Soon after Meena’s departure, an old woman and a little boy, no more than five years old, walked into the temple and knelt before the Krishna idol. The idols, harshly illuminated by a white CFL bulb, did not hold the boy’s attention for long. He was more enamoured by a swarm of ants nearby.

The woman, Kamala Devi, 72, also denied that Bandhu had raped the children, despite his conviction.

“I live right down the street and have lived in this village all my life. Nothing like that has ever happened here. We live in harmony and my people don’t commit such disrespectful acts.”

However, Kashmiri Tiwari, 60, who runs a shop metres away from the temple, told Newslaundry that the incident had taken place, though she added that such depraved acts were out of character for the community. She also downplayed the rapes.

“Nothing happened. They made a big deal out of nothing,” said Kashmiri, who also regularly volunteers, or offers seva, at the temple by sweeping it. “The children were from families who are not from here. They lived here on rent and worked menial jobs. The priest was also not from here. The children complained to their parents that the priest had done something with them. Then the priest was kicked out of the village and the families also left after that.”

It was just a misunderstanding, she maintained.

‘Some people even blamed my sister’

Back in front of the temple, Satish Kumar, a 35-year-old taxi driver, washed his car while his two sons played music from within it. Newslaundry asked him about the rape.

Pausing for a moment, he said, “Yes it happened here only, in this temple. The two children used to play here and one day, they told their parents that the priest had been violating them for a week. Several villagers, myself included, then went in to confront him, and we found him in his underwear lying obscenely on the temple floor.”

Satish Kumar, who was one of the people who 'confronted' Bandhu.
Meena Singh, who says she urged the villagers to call the police.

Satish said he remembered feeling an indescribable rage when he saw the priest. He said, “We beat him, that old priest. We beat him with sticks, our hands, anything. It was only because he was very old that we stopped beating him. If he was younger, we would have killed him. We then handed him to the police.”

Satish’s chachi or uncle's wife, Meera Singh, 48, also talked about the day. The window in her home looks straight into the temple and she remembered watching a crowd of men beat Bandhu.

She said, “I was the one who stopped them from killing him and urged them to call the police. I felt sick at what he had done. I am sure the family will be relieved to know that he will die in jail. They still live here, a couple of lanes away from the temple.”

She pointed towards a boy playing with marbles nearby. “His sister was one of the girls.”

The boy, who was 16, confirmed this to Newslaundry, saying his sister had been seven years old at the time. The nine-year-old victim had been their neighbour, but the family moved away a few years ago.

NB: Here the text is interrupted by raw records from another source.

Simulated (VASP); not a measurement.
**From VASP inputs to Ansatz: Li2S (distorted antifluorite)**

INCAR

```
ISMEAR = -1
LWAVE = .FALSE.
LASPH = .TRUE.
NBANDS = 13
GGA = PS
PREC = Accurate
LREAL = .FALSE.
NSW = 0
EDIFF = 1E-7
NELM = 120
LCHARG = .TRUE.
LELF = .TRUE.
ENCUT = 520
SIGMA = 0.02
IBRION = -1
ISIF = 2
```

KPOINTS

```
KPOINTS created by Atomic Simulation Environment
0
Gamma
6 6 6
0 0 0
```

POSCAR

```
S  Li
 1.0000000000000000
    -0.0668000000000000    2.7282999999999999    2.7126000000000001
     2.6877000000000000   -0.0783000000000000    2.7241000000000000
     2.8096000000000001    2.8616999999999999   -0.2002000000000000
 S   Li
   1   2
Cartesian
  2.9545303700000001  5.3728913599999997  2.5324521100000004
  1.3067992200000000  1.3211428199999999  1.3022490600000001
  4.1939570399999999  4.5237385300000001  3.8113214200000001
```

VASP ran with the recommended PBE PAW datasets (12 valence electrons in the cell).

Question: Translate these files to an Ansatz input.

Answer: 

The boy said. “It was difficult being here right after it happened, but now people have mostly forgotten. Some people even blamed my sister and said that she continued to go to the temple because she liked it. She was seven, how could she have known? But now she has grown up and has put it behind her.”

Does the family still visit the temple? No, he said.

“We don’t go there. But there is a different priest now who people say has a family. He won’t do something like that if he has a family,” he said.

Has anything been done to make the temple feel safer? He said, “The priest was changed, which is good. Maybe they can put CCTV cameras inside to prevent anything like this happening again. But we will never go back.”